Wasn't it easy to find an equilateral triangle's side

Draw a point $Q$ so that triangle $ACQ$ has side lengths $CQ = 4, AQ = 5$ and $AC = a$ being the side of the given equilateral triangle $ABC$ . This makes triangle $ACQ$ congruent to triangle $BCP$ .

Then, since $CP = CQ = 4$ , triangle $PCQ$ is isosceles. Also, since $\angle BCA = 60$ degrees and triangles $ACQ$ and $BCP$ are congruent, we have that $\angle PCQ = 60$ degrees as well. This fact, together with the facts that $CP = CQ = 4$ , implies that triangle $PCQ$ is in fact equilateral, and thus $PQ = 4$ . But with $PQ = 4, AP = 3$ and $AQ = 5$ we have that triangle $APQ$ is a right angled triangle with $\angle APQ = 90$ degrees.

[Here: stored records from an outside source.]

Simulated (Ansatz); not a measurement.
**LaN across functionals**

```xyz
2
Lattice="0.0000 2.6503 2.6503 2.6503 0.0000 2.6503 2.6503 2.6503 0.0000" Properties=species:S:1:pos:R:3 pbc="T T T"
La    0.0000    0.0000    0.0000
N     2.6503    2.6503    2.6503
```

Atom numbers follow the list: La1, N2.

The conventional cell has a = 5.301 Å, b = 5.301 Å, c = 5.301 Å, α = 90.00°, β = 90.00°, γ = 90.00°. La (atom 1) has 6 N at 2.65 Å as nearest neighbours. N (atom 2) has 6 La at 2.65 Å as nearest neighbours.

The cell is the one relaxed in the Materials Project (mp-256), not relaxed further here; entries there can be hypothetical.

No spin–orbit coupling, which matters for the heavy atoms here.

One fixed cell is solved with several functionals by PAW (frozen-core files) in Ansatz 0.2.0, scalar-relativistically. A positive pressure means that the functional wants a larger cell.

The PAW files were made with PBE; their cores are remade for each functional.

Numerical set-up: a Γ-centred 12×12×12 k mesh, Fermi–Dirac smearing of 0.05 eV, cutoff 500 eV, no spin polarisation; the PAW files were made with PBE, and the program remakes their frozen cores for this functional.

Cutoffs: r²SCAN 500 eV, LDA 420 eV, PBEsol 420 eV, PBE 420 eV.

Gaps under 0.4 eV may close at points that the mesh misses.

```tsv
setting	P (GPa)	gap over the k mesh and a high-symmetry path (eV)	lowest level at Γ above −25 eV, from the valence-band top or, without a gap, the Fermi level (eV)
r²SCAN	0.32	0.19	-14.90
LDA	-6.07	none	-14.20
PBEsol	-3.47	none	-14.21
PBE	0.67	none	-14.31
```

Thus $\angle APC = 60 + 90 = 150$ degrees. Now we just need to use the Cosine Law on triangle $APC$ to find that

$(AC)^{2} = (AP)^{2} + (PC)^{2} - 2(AP)(PC)\cos(\angle APC)$

$\Longrightarrow a^{2} = 3^{2} + 4^{2} - 2(3)(4)\cos(150)$

$\Longrightarrow a^{2} = 25 + 12\sqrt{3} \Longrightarrow a = \sqrt{25 + 12\sqrt{3}} = \boxed{6.766}$ to $3$ decimal places.

Rotate about C by angle 60 and use cosine formula

@Julien Bongars

Using an identity $2\Delta xxx=\Delta aaa+\Delta bbb+\Delta ccc+3\Delta abc$ we can easily get a formula for any three numbers. This is closely related to the formula of the Napoleon triangle side. The triangle side as explained in this problem is in fact $\sqrt {3} x$ where x is the length of the Napoleon equilateral triangle. The formula is: $\sqrt{(4 \sqrt{3} A + a^2 + b^2 + c^2)/2}$ where A is area of a triangle formed from $a, b, c$ .

These kind of problems can be solved for any values of distances of point P from the three vertices. I have a generalisation for this using rotation and then evaluating the areas of the rotated figures.